Could someone provide some help?

Answer 1

Consideration without any computation

See this post where I explain how in general you have 3 real degrees of freedom when mapping one conic to another. From your third condition you know that you have two fixed points, accounting for two of these degrees of freedom. From the second point you know that the two intersection between the $y$ axis and the parabola (one of them at infinity) must map to the two intersections with the circle. If one maps to one then the other will map to the other thanks to the symmetry of the setup. But which maps to which is open, so you have 2 choices.

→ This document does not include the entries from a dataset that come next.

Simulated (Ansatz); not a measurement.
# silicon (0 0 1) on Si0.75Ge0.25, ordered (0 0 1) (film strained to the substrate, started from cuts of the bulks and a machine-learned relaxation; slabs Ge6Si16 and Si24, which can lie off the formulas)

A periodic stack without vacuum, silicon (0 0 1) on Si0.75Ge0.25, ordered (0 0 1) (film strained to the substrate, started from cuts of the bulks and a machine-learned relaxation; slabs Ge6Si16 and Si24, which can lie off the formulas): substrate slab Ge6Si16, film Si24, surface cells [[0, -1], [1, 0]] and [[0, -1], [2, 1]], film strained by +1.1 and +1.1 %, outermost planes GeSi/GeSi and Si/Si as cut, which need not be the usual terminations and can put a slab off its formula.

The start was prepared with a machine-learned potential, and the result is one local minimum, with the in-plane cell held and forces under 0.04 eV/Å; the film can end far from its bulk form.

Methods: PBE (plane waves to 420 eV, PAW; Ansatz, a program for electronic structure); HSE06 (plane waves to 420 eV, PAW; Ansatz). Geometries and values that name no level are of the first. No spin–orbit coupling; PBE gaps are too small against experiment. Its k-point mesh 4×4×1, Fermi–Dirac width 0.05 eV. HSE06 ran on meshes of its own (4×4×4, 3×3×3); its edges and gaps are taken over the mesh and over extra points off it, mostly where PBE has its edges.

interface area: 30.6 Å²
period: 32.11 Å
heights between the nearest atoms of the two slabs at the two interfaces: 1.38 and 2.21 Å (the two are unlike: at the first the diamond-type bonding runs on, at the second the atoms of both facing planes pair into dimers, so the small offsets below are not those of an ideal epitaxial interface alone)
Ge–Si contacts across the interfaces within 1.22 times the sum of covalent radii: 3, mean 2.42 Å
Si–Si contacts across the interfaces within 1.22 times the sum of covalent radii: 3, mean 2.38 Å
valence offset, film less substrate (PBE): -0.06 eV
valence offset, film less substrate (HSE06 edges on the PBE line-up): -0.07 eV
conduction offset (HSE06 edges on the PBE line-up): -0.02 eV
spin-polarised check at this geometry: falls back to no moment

Computation with homogeneous coordinates done right

If you want to stick to your approach, but take homogeneous coordinates into account the right way, you get something like this:

$$ A(1:1:1)=(a+b+c):(d+e+f):(g+h+i)=1:1:1 \\ \Rightarrow\quad a+b+c=d+e+f=g+h+i\\ A(-1:1:1)=(-a+b+c):(-d+e+f):(-g+h+i)=-1:1:1 \\ \Rightarrow\quad -a+b+c=d-e-f=g-h-i $$

for the two fixed points and

$$ A(0:0:1)=c:f:i=0:\pm\sqrt2:1 \\ \Rightarrow\quad c=0, f=\pm\sqrt2i \\ A(0:1:0)=b:e:h=0:\mp\sqrt2:1 \\ \Rightarrow\quad b=0,e=\mp\sqrt2h $$

In total you count $2+2+2+2=8$ linear equations, enough to determine all variables up to a common factor which is without geometric relevance. You see the two cases in the $\pm\sqrt2$ there. Strictly speaking this is just expressing your third condition and the pointwise version of the second.

Verifying the map between conics

That the resulting transformation $A$ indeed maps the parabola to the conic is probably best verified in a final step:

$$A^T\cdot\begin{bmatrix}1&0&0\\0&1&0\\0&0&-2\end{bmatrix}\cdot A =\lambda\begin{bmatrix}2&0&0\\0&0&-1\\0&-1&0\end{bmatrix}$$

In other words, if you put a (preimage) point $p$ into the quadratic form of the parabola on the right hand side of the equation, it is zero if and only if the transformed point $Ap$ makes the equation of the circle zero, i.e. the central matrix on the left.

A concrete solution

For readers who need a concrete solution to help understand the above, here is one. But don't cheat your learning experience by just copying that!

$$A=\begin{bmatrix}a&b&c\\d&e&f\\g&h&i\end{bmatrix}=\begin{bmatrix}4\mp2\sqrt2&0&0\\0&4\mp3\sqrt2&\pm\sqrt2\\0&3\mp2\sqrt2&1\end{bmatrix}$$

For completeness: Why considering the whole line is no good

You could also express the second condition literally. The line $1:0:0$ (i.e. $1x+0y+0=0$) is to remain fixed. Lines are mapped using the inverse matrix, or equivalently the adjugate which is eqivalent up to an irrelevant factor. You have

$$\operatorname{adj}(A)=\begin{bmatrix} ei-fh & ch-bi & bf-ce \\ fg-di & ai-cg & cd-af \\ dh-eg & bg-ah & ae-bd \end{bmatrix}\\ \operatorname{adj}(A)(1:0:0)=ei-fh:fg-di:dh-eg=1:0:0 \\ \Rightarrow\quad fg-di=dh-eg=0 $$

So this gives only two conditions, not four as what we got above from mapping explicit points on that axis. What is worse is that the condition is no longer linear. The condition for mapping the parabola to the circle written above is also quadratic in $A$, and if you use the general line equation you need that condition in full. So on the whole I'd rather avoid this approach and instead stick to the points of intersection.